One of my favorite means of underlining just how out of touch I am with popular culture is to read the end-of-year “What’s hot and what’s not” predictions. Looking back on what was supposed to have been hot in the year just ending and realizing I have no idea what most of them are (or were) would be a humbling experience if I decided to take it seriously. (Honey Boo-Who?)
I guess they’re fun to write, and unlike political pundits — whose 2012 election predictions were parsed immediately on Wednesday, November 7 — I doubt anyone gets called out if the predictions didn’t hold up. Or, for that matter, if anyone’s checking to see if the things/people supposedly reaching their sunset of popularity on December 31 were in fact predicted to be the in things on January 1. My guess is that since virtually none of these is a life or death issue, being wrong doesn’t disqualify you from making predictions next year (after all, it’s not like political pundits go away after being wrong either.)
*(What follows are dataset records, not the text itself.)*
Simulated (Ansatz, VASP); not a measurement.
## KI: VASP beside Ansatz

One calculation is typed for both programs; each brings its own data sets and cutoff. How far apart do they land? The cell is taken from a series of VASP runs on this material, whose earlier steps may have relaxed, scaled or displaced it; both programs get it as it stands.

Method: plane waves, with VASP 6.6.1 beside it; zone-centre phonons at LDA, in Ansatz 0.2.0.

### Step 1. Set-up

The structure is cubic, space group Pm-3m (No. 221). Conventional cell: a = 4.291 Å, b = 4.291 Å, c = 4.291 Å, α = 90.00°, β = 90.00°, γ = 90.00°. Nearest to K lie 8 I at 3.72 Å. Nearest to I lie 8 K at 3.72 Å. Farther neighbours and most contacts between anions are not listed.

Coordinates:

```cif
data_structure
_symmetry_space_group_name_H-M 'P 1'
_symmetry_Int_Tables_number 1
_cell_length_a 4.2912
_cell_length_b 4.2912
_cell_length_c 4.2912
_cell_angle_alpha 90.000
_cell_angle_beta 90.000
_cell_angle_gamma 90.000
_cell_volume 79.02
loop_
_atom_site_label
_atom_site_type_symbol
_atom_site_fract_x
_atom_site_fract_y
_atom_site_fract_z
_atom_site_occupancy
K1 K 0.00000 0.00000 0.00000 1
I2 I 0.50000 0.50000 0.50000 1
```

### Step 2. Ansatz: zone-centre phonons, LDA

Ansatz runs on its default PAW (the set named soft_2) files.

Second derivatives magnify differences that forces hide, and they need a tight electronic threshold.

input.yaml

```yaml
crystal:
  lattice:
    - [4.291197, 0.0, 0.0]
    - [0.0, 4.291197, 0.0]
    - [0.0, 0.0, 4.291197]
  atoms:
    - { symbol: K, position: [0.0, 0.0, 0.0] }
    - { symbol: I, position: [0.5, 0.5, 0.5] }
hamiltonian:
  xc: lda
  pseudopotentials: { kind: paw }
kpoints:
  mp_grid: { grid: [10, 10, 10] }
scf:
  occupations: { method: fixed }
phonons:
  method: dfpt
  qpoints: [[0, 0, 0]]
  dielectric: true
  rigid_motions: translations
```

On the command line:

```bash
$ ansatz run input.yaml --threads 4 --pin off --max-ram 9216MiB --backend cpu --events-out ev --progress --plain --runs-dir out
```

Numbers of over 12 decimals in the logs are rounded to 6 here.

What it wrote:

Wine writers are not immune to the lure of making predictions. Since it’s a subject I follow, I feel a little better qualified to evaluate predictions in the wine world than deciding if Eva Longoria has indeed eclipsed George Clooney as the new politically-aware celebrity for 2013. (Please, girls. You’re both pretty. Now can’t we all just get along?) Some prognostication is easy. If wine made from Varietal X has been getting more and more press through 2012, it’s not a stretch to imagine it will become popular in 2013 as more people try it. Predictions can be aspirational too. If a wine writer has been beating the drum for a winery/grape/region, it’s only natural that he or she will hope that all that effort will come to something. Luckily, though, they’re usually self-aware enough to couch their predictions in question form: “Will Varietal X finally get the recognition it deserves in 2013?” This leaves the writer free to say “apparently not” with no egg on the face later.
The best part of these reading-the-grape-leaves columns is finding predictions that make me say, “I’ll drink to that.” My favorite for 2013 comes from Brooklynguy, a wine and food blogger. One of his what’s over for 2013 is “the idea that there is a ‘perfect’ wine and food pairing.” Please join me in giving this a hearty, Homer Simpson-style “Woohoo!”
Don’t get me wrong — I think that a great pairing of wine and food is a wonderful thing. When each brings out the very best in the other, creating a whole greater than the two separately, it’s amazing. The trouble is, like simultaneous orgasm or a tenor who looks and sounds good, it’s infrequent at best. But it’s so hyped and set up to be one of the holy grails of experiences that it’s rarely going to meet expectations, for two reasons:
- Everyone perceives flavor differently, and things don’t necessarily taste the same each time. So the beautifully photographed food and wine spread in that glossy magazine or the reverent recommendation of a restaurant sommelier may not taste as transcendent to you as it did to them. I may be out of touch with this, but I rarely find that these pairing recommendations are inexpensive, so you can end up spending a lot of money for something good, but not the experience you’d hoped for, compounding disappointment. And because we all perceive flavors differently depending on circumstances, even those august wine and food gurus may not find that particular pairing so enchanting each and every time.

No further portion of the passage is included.